Myanmar's attractions lie largely in the area of the spiritual. Temples, pagodas and historical sites boasting so many attractions that it would be impossible to take them in during a single visit. With friendly locals, a tropical climate, cheap transportation and truly awesome sights, Myanmar is a fascinating and bewitching destination.
|Bagan||Inle Lake Area||Pindaya Caves||Kalaw|
Bagan is located at the eastern bank of the Ayeyarwaddy River, with over two thousands and two hundred religious monuments still standing and some two thousands in ruin conditions. This once splendid and glorious capital of the first Myanmar Empire, built between 9th and 11th century, can be specified as one of the richest archeological sites in Southeast Asia. It is the most amazing site in Myanmar, which is dotted with thousands of ancient pagodas, shrines, ordination halls and monuments. Visitors can embark on a spiritual and historical journey by going from one temple to another as all the buildings are beautifully and uniquely designed. Once in Bagan, the tourist can enjoy the spectacular views from the bucket of the Bagan hot air balloon. Bagan is also home to Myanmar's archaeological museum, as well as the highly revered Mount Popa.
Shwezigon Pagoda is considered as Bagan's most significant shrine. It is said that the structure was built to enshrine one of the four replicas of the Buddha’s tooth in Kandy, Sri Lanka. The construction was started by King Anawrahta, but the project was not completed until the rule of King Kyanzittha.
Dhammayangyi Temple is one of the four major Bagan monuments and ranks alongside Shwezigon Pagoda, Ananda Temple and Thatbyinnyu Temple in importance. Its grandiose architectural plan is similar to Ananda Temple and was built by King Narathu, also known as Kalagya Min, 'the king killed by Indians.

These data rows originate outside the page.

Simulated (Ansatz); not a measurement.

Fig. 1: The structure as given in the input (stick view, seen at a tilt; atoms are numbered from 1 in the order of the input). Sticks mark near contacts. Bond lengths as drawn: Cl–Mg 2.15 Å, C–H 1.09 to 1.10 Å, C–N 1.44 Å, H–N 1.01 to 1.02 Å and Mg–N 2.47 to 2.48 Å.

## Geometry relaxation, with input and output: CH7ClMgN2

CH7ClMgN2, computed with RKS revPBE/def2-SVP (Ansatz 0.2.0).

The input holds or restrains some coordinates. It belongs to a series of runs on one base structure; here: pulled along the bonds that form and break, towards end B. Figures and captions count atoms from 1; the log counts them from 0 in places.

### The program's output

Gawdawpalin Temple is one of the biggest shrines in Bagan, and the most imposing because of the Buddha images to be found on the ground floor. The building of the two-storey temple was commenced by King Narapatisithu but it was his son who completed the construction. The name of the temple means 'the throne which has worshipped.
Thatbyinnyu Temple is the highest temple in Bagan with 61-metre tall. The towering structure gets its name from the Omniscience of the Buddha, as ‘thatbyinnyu’ means omniscience in the Myanmar language. Built in the 12th century by King Alaungsithu, it is one of the earliest examples of two-storey temples.
Mount Popa, considered as one of the most popular pilgrimage spots in Myanmar, is an extinct volcano where the Popa Taungkalat Monastery is found. A visit to Bagan would not be complete without a trip to Mount Popa. Popa used to be called the ‘Mountain of Spirits,’ and is still recognized as a dwelling of 'nats,' or spirits of ancient ancestors.
Bagan Archaeological Museum was officially opened in 1998. Tourists who want to explore the history of Old Bagan can visit the museum to see objects used during the Bagan period. The first floor houses the showrooms for visual arts and coiffures of court ladies, while the second floor has display rooms with religious themes. The opening hours are from 09:30 to15:00 daily except Mondays and public holidays.
Inle Lake, a huge lake over Shan State Highland, beautifully located at the base of steep green hills, is remarkable because of its inhabitants. This vast picturesque lake, 900 metres above sea-level, is one of the main tourist attractions in Myanmar. The lakeshore and lake islands bear 17 villages on stilts, mostly occupied by the Intha people. Thousands of people live around the lake but, most impressively, many live on it. Whole villages rest on stilts surrounded by water. Here the stress is on lovely lake scenery, hazy distant mountains and interesting local society. The vast lake, natural and clean, is studded with floating islands and is renowned for its scenic beauty, unique leg-rowers and colorful local markets. You can hire a boat and travel around the lake, visiting many villages in the lake as well as to the famous floating market (the real floating market for the real Inthas) and floating Phaungdawoo Pagoda. The pagoda festival is held once a year in end of September or early October with famous boat race of Inthas.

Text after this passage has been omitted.